Latest Public Sector News

26.09.17

Almost all council landlords silent after Grenfell tragedy

Fire Door Safety Week has kicked off with the release of information revealing that since the Grenfell disaster only 10% of social landlords have been in direct contact with their tenants to discuss fire safety measures.

In total, 40% of renters have said that their escape routes are not clear, and 39% reported that they had seen fire doors propped open in a clear health and safety breach.

There were widespread reports of damage to fire doors, and of those who reported a fire safety concern to their landlords, almost a quarter said that they waited weeks for a response.

Worryingly, over half of the tenants questioned said that they did not feel prepared for what they should do in the event of a fire, while almost a quarter of those living in a rented apartment felt understandably anxious since the tragic fire – which killed an estimated 80 people, ripped through the tower block and highlighted the fire safety concerns within social housing.

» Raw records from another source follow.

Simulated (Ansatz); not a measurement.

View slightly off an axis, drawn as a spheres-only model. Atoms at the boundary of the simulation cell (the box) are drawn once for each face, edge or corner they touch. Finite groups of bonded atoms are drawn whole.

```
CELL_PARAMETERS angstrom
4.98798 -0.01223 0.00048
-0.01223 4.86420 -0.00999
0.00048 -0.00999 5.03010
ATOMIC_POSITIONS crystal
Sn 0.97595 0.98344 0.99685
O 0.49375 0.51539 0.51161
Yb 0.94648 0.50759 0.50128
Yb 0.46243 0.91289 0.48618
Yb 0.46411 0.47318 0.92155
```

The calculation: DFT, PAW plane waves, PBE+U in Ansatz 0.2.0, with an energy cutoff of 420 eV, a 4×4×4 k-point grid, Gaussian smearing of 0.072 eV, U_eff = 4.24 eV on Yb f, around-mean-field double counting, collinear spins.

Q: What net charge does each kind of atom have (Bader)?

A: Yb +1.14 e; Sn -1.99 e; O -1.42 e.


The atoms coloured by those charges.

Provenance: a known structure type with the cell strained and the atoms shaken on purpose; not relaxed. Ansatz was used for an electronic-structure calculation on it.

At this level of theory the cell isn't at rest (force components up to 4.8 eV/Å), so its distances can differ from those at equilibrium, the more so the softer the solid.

Paul Fuller CBE, chief fire officer of Bedfordshire Fire and Rescue Service and chairman of the Fire Sector Federation, said: “It is simple. Proper fire doors save lives, but only if they are correctly made and installed, and certainly not if they are wedged open or in disrepair.

“Too often our officers walk into a building and see fire doors in an appalling state. We do what we can to advise and enforce the responsibilities of a building owner, but it is time for the Responsible Person to really step up.”

Since the tragedy took place in London, government-appointed investigators have discovered that just eight council housing buildings that are over 18 metres tall have passed key fire safety tests. In total, 165 tower blocks were deemed not to comply with proper regulations.

Some local authorities, such as Salford and Southwark, have earmarked millions of pounds’ worth of investment to safeguard their tower blocks considered to be at risk, but many have complained that there are insufficient funds available to carry out proper checks and install necessary safety measures.